The newest generation, which was launched early in 2022, provides three new major features:
Advancing NPU Technology
- Scatter-gather helps prevent memory bottlenecks and provides effective data feeding to the ALUs (Arithmetic Logical Units).
- Extreme low power mode allows the NPU to operate without DRAM to support always-on scenarios.
- Multi-precision ALU provides FP16 (Half-precision floating-point format) support in addition to existing INT8 and INT4 support using a single ALU to achieve greater efficiency and flexibility.
“We believe that advancements in NPU technology will continue at three different level. The first level involves enhancing efficiency at an IP level,” explained Park. “One approach is ensuring the massive number of ALUs are well fed with data and well utilized. Another method is making more ALUs available through an increased compute density. Work reduction through bit-precision optimization and better gating of unused blocks can also help.”

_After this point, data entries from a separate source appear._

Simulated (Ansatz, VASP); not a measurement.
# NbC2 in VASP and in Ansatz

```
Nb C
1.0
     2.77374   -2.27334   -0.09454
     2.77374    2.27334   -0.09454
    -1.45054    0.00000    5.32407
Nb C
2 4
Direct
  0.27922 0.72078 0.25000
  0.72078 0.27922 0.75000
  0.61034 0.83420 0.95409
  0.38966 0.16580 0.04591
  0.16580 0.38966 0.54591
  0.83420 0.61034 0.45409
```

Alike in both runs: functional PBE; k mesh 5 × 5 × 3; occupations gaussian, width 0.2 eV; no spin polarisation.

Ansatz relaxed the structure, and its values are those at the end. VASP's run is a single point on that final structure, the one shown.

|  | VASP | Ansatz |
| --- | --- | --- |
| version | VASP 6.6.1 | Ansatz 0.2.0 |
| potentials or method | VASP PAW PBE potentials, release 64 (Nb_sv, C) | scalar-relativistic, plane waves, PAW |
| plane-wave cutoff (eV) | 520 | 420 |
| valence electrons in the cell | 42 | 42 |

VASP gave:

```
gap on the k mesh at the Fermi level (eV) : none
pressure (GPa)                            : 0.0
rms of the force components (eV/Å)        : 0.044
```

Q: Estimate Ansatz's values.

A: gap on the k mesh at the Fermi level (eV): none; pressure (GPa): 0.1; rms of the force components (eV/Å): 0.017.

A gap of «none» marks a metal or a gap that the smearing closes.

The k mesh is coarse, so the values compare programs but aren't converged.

The power limit of today’s mobile devices will soon support IPs running at the lowest possible voltage supported by processer technology. This will make it difficult to translate performance improvement to efficiency improvement which is why other methods are needed to improve NPU technology.
“The second level involves improving system-wide power efficiency. Improvements in NPU efficiency see other components in the system starting to use a significant amount of power. Other components that have been ignored are CPU, ISP (Image Signal Processor), NOC (Network-on-Chip), DRAM and Power Management IC,” said Park. “Power consumed by other IPs is generally proportional to the inference rate and if those IPs don’t improve at the same rate as the NPU the budget for the NPU will reduce over time. Minimizing cross-IP data movement while increasing CPU task offloading to more efficient cores are some of the ways to drive improvement at this level.”